Explore keyboard functionality for accessible experiences.
- One of the most important requirements for accessibility is keyboard usage. Why, because this actually affects people with many different types of disabilities. When you make things accessible to use with a keyboard, you make it work for anyone who can't use a mouse. Some people like Maxine have mobility challenges or issues with dexterity. And some people like Mary can't see the screen and need to use a keyboard. You also make it accessible to people that use other assistive technologies like voice recognition software, switches, or other devices.
Remember we don't have those technologies or disabilities represented in our personas, and that's okay. As you learn more, you'll create new personas that represent these functional needs in different ways. Here's the key principle to remember. You must be able to complete all tasks using a keyboard. Must, this is not optional, and it's the very first thing I test when I'm looking at a client's site to see how accessible it is, and it should be the very first thing you look at too. The simplest way to understand it is to look at some examples.

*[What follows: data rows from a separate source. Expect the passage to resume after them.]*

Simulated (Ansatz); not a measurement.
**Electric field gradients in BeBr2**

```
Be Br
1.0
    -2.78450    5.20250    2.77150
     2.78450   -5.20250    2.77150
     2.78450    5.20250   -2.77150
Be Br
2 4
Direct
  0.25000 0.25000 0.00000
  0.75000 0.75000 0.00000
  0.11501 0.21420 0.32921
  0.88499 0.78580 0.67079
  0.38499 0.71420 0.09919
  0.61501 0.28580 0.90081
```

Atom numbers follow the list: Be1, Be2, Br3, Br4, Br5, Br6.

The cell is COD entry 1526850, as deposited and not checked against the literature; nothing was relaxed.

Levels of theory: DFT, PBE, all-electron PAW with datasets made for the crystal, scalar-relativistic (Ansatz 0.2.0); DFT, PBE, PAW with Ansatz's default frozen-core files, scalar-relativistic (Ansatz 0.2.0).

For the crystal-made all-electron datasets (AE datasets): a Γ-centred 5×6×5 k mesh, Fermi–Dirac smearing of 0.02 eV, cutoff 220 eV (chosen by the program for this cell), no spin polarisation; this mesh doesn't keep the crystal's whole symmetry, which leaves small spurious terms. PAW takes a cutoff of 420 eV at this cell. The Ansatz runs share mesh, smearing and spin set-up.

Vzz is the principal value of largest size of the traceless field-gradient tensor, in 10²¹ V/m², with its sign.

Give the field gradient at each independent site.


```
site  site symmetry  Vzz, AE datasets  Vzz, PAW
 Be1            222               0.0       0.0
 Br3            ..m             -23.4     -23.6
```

We've got an example here where I'll start to tab through the page using the keyboard and you can see that I can access the things in the navigation. You can see that they're changing as I tab through them. But when I make it to the next part or the main part of the page, you can see that the keyboard skipped over every block of content that's here. I can click on each one of these to select them with the mouse, but it requires the mouse.
There's no keyboard mechanism for me to be able to do this. So as I tab through, you can see the tab focus goes straight from the navigation down to the Request a quote button at the bottom. In this version of the page, we've actually enabled all the keyboard navigation that we need. So as I tab through, I tab through the navigation and I get to the main content and I can use my arrow keys to move between these blocks of content, and I can tab off of that block and onto the Request a quote button.
Let's look at a more complex example. The main functionality on this page is a map, and there's a lot of different controls on it that I can click. I can pan up, pan down, pan left, pan right multiple times. I can recenter the map. I can zoom in, zoom out, and I even have little flags available that tell me some data about each pin on the map when I click on it.
So in order to make sure that we're providing equal functionality for all different users, we need to make sure that all of that functionality is available for somebody using a keyboard. We can do that quite easily by making sure that each one of the controls that we clicked on with the mouse is a simple button. So as I tab through the interface, we'll take the focus down into the map. You can see, as I use the keyboard, each control inside the map takes the focus.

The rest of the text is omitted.